Amid a slow down in the economy, higher financing costs, and mounting fears of a recession, real estate values are fast declining. But the downturn is an opportunity for investors who stick with their real estate holdings — or invest more — during the downturn.
In fact, superior returns in real estate tend to follow recessionary periods, according to the latest report from Cohen & Steers, which has $88 billion in assets, including $56 billion in real estate.
“When you look back, whether it’s on the public or private side, the best returns in real estate follow periods of economic and capital markets disruption,” James Corl, head of private real estate at Cohen & Steers, told II. “It’s just axiomatic that once we pass the point of maximum uncertainty in the markets…you can see some very interesting returns. But the setup for that is going to be painful.”
Real Estate Investment Trusts are already down 17. 4 percent through August as measured by FTSE Nareit All Equity REITs Index, according to the report, called “Recession and the Roadmap for Listed and Private Real Estate.” But the drop is in line with the historical performance of REITs during recessions. Private real estate, which is valued quarterly, hasn’t yet caught up with its public peers. But it will.
“Listed tends to lead private real estate in both selloff and recovery during recessionary periods,” according to the report. “Differences in the real-time pricing of listed REITs and private real estate can create significant short-term dislocations. By understanding the leading and lagging behaviors of private and listed markets, real estate investors may be able to tactically allocate at different times across the two asset classes, seeking to take advantage of how markets have priced in current conditions.”

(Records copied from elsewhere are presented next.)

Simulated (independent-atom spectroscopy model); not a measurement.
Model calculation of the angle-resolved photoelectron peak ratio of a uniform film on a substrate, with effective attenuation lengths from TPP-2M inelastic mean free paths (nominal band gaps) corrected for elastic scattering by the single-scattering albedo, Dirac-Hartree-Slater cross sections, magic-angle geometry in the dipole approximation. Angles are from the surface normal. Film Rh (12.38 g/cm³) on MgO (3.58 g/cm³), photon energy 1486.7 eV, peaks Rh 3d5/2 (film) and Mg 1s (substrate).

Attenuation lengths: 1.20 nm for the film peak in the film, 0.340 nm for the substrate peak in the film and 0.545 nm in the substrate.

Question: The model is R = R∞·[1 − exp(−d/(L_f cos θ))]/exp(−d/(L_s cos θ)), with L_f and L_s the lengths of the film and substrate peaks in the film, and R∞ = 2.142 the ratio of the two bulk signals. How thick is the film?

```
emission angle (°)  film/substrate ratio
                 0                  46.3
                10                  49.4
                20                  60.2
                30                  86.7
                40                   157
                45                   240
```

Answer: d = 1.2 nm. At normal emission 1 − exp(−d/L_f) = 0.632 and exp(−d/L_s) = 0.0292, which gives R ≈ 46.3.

Investors may have opportunities in private real estate for a number of years. “Against the backdrop of our base case of an average recession, we expect private real estate values to sell off as much as 15 percent,” wrote the authors of the report. “A deep recession, though unlikely in our view, could possibly push prices down as much as 25 percent.”
Cohen & Steers argues that the market is already in a “shallow recession” after a few quarters of negative GDP growth. Investors who can take advantage of the current real estate market dislocation will reap attractive returns in the next two years, according to Corl. “Because of the big reset [in pricing], I think 2023 and 2024…will likely be very strong,” he said.
Real estate will continue to serve as a hedge against inflation. Sectors with shorter lease durations, such as self-storage and hotels, can adjust rents quickly to keep pace with inflation. These sectors demonstrate greater cyclicality and can serve as a buffer against inflation, according to the report.
Technology will also play a key role in determining winners and losers in different real estate sectors. According to Cohen & Steers, cell towers, healthcare facilities, and data centers are “emerging secular winners” as a result of tech innovations over the past few years. Real estate in the Sunbelt and so-called surban areas are also new opportunities as people have moved out of some urban areas into less dense cities and suburbs across the country.
“It’s very difficult to paint the whole real estate market with a broad brush,” Corl said. “Some opportunities and areas are a lot less obvious [investments] than others.”